How to Tune Up an Engine

engine tune up

Performing preventive maintenance and replacing worn parts at suggested intervals improves engine performance and reliability while protecting your investment.

Engines are no different from other vehicle systems in that they too have parts that wear out and need to be replaced according to vehicle manufacturer guidelines that are based on time and mileage. Waiting for parts to fail before performing a routine engine tune up is a recipe for disaster as significant engine damage could occur. Follow these steps to perform a routine engine tune up and to understand which engine components need to be examined, and possibly replaced, and why.


Vehicle System
Engine Fuel System
Skill Level

This is a project that needs some know-how

Time to Complete
1-2 hours
  1. Inspect the cooling system's rubber hoses.

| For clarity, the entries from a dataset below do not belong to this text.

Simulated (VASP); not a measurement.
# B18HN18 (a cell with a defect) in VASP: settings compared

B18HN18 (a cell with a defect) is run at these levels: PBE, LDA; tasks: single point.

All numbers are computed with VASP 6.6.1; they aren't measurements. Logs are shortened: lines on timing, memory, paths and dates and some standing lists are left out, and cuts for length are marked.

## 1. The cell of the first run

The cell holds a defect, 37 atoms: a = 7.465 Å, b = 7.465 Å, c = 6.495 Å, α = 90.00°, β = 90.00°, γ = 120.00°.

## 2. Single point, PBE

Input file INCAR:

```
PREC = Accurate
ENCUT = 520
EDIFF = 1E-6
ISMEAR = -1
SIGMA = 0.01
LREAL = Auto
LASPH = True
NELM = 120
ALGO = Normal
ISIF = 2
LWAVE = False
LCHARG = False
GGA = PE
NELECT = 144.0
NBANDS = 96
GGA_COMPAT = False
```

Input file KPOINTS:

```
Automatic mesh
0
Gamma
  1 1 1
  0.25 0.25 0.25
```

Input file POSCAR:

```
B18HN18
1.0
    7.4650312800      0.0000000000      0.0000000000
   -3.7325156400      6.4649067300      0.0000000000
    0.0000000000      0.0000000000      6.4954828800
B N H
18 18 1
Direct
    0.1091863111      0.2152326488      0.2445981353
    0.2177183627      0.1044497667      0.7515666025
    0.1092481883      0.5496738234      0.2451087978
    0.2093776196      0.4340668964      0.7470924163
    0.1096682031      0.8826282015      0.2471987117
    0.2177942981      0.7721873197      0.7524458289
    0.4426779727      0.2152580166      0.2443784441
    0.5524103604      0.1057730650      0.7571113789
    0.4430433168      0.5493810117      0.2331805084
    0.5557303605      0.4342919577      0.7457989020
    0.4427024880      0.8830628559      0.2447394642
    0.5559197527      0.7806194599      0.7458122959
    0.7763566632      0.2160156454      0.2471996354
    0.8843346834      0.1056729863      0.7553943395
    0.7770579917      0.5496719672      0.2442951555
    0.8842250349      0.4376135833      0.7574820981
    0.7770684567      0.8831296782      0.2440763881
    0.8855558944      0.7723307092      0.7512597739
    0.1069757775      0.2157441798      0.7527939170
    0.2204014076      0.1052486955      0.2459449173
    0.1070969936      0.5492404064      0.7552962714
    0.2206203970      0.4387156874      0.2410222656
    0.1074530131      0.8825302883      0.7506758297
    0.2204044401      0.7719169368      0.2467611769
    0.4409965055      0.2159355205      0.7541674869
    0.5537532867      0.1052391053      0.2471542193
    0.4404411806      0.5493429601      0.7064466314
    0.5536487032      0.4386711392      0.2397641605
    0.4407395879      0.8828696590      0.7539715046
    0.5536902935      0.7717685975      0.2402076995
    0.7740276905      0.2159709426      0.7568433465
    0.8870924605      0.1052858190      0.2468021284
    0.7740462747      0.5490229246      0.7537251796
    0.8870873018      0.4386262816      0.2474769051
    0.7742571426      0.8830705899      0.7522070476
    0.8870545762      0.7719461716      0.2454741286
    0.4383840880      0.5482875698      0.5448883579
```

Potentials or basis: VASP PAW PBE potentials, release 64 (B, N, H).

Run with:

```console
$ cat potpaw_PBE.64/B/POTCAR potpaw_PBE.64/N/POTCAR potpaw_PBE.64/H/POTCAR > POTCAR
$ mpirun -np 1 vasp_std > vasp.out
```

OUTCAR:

    Look and feel for cracking, soft spots or swelling at the connection points. Replace the hoses based on inspection results or according to vehicle manufacturer guidelines. Check hose clamps carefully, as wear and rot tends to be concentrated near clamps.

    an upper radiator hose in the engine compartment
  2. Inspect all the vacuum lines on the engine for cracking, dry rot, tightness of fittings and overall condition.

    A vacuum leak can be enough to cause a rough-running condition or trigger a trouble code in the engine computer. If you're in doubt about a vacuum line's condition, you can spray carburetor cleaner along its length while the engine is running. If there's a leak, the vacuum will pick up the carb cleaner and suck it in, and you'll hear a difference in the engine's idle.

  3. Visually inspect the vehicle's rubber serpentine belt, or V belts on older vehicles.

    Look for cracks or fraying on the belt's surface and between the belt's teeth. Replace the belts based on inspection results or according to vehicle manufacturer guidelines.

    a serpentine belt shown routed on the pulleys
  4. Inspect and replace the air filter regularly.

    This filter traps airborne contaminants and prevents them from entering the engine. As a result, it needs to be replaced regularly to help ensure engine performance. Remember to clean out the air filter box and make sure its intake hose fits tightly. Clean out any bugs, leaves and debris in the cowling area (by the wipers) while you're at it.

  5. Replace spark plugs and, if equipped, spark plug wires.

    Spark plugs wear out and need to be replaced based on vehicle manufacturer guidelines. In many of today's vehicles, that's usually around the 100,000 mile mark. Spark plug wires wear out, too, thanks to the high-voltage and high-heat environment they operate in, and need to be replaced similarly.

    closeup of a spark plug in a socket with the engine in the background
  6. Inspect and replace the distributor cap and rotor, if equipped.

    The same heat and voltage responsible for wearing out spark plug wires are also exacting their toll on your vehicle's cap and rotor. Look for oxidation on the cap's contact points and center button, or "carbon tracking" along where the rotor spins and makes contact.

    NOTE: Many newer vehicles no longer use a distributor and plug wires. In these cases, you will want to replace the coil-on-plug units, which are located directly on the spark plugs themselves. COP units are usually fairly inexpensive and not too difficult to access.

  7. Replace the O2 sensor.

    Think of the oxygen sensor's responsibility in terms of telling the engine when to breathe. A worn sensor can lead to decreased fuel mileage and performance. Follow vehicle manufacturer's guidelines for replacement intervals. Remember that there's likely to be more than one O2 sensor, usually with one located farther downstream by the catalytic converter.

    O2 sensors can be tough to loosen and remove, since they are subjected to so many heat-up/cool-down cycles in their service life. You may find it easier to remove the O2 sensor when the engine and exhaust are still a little warm. Remember to use an anti-seize compound when you replace the sensor.

  8. Replace the PCV (positive crankcase ventilation) valve based on vehicle manufacturer guidelines.

    Older vehicles have a PCV valve and it functions in a one-way direction to vent crankcase gases back through the engine.

  9. Replace the fuel filter.

    This filter removes debris from the vehicle's gas supply and stops it from reaching the engine where it can clog carburetors or fuel injectors and lead to poor performance, hard starts, or engine failure. Check your vehicle's owner's manual for the location of the fuel filter (many are in the tank and inaccessible).

  10. Pro Tip

    Review the maintenance schedule included in or with your vehicle owner's manual for recommended guidelines on when to service various vehicle systems.